INDIA BOMBAY SE SENSEX INDEX & USD/INR

India’s Sensex Index might be forming a major top reversal (Head & Shoulder Top) in the past two years. The length of the distribution period makes this pattern significant. 3 important technical levels showing strong resistance at 18,000 levels. These are; 200 day moving average, horizontal resistance (green line) and the downtrend channel. H&S pattern will be confirmed if the index breaks down the support at 15,700. RSI failing to move above 50 levels while the price found resistance at the 200 day moving average increased the possibility of a larger scale correction. Overall bearish outlook…

Weak Indian Rupee versus US Dollar does not bode well for the equities. INR is targeting 52 levels.

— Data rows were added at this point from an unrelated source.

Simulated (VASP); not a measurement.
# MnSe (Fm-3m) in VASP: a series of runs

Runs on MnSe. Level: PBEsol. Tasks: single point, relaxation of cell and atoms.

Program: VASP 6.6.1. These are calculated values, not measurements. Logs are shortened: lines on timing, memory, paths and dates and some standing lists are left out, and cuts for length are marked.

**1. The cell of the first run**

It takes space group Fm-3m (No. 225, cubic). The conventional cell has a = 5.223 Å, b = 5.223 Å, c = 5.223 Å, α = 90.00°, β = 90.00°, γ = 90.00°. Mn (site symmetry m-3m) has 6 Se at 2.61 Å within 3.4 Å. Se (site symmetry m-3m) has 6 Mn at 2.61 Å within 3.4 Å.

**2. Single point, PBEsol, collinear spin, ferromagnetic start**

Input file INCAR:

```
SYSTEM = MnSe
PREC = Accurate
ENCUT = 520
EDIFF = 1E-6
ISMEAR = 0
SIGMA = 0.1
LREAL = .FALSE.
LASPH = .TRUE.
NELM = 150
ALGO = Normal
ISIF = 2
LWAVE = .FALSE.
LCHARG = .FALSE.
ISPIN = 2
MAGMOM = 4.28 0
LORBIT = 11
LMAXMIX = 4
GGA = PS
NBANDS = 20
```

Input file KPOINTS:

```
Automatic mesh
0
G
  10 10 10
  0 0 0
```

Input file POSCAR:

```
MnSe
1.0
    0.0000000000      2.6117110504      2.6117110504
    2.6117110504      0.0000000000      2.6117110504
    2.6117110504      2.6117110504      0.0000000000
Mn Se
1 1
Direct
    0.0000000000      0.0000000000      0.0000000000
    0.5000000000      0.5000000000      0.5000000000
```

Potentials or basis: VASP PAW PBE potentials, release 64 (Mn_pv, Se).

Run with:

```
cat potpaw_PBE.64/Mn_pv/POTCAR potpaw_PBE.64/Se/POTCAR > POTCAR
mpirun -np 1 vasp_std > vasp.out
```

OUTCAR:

FRENCH GOVT 10 YEAR YIELDS

The chart above shows the 10 year yield on French government debt in the past 5 years. Question is: with yields reaching 3.7 levels how long can France keep its AAA rating? If this is a double bottom formation we can expect yields reaching 4.8 in the following weeks.

INTEL & MICROSOFT

Symmetrical triangle is one of the common technical chart pattern that we see on almost every time frame on a price chart. It is easy to spot on a price chart and usually followed as a continuation pattern (consolidation before the trend resumes). The two charts above analyze similar symmetrical triangle patterns on Intel and Microsoft. Intel has breached above the upper boundary of the consolidation while Microsoft is still below the upper boundary. After these type of breakouts we would like to see price holding above the previously broken support/resistance level. Resistance should become support. In this case Intel should not fall below 23.60 level. If Intel holds above 23.60 in the next few weeks we will expect the price to reach 28 levels and Microsoft to follow the same pattern and breakout from the consolidation range. in the short-term both charts have neutral/positive technical outlook.

WTI CRUDE OIL

The chart above shows the continuous contract for Light Crude Oil. 200 day moving average and last 6 month’s downward trend (green line) are both strong resistance at $93 level. Light Crude formed a bearish wedge that could give way to another leg of sell-off towards $70-$75 range. Rebound has been weak and choppy which a clear pullback to the previously broken 200 day moving average. Unless we see a sharp recovery above $93 level we should expect lower prices on crude oil.

ROUGH RICE

Head and Shoulder is a common technical analysis chart pattern that helps us identify major reversals. An inverted H&S would signal a base formation and should be regarded as a bullish development on the price chart. While H&S top is a bearish chart pattern that signals further weakness in price. Rough Rice which lagged most of the agricultural commodities’ performance during 2009-2010 period might be forming an inverted H&S pattern. 16 level was critical resistance and Rough Rice broke above this in the last one month. If July-August period is a pullback to the broken resistance at 16 level, Rough Rice should resume its uptrend in the following weeks. First short-term target is at 20.50 and the calculated possible H&S formation price target is at 27.50. Failure to hold above 16 level will change the positive technical outlook to neutral/negative.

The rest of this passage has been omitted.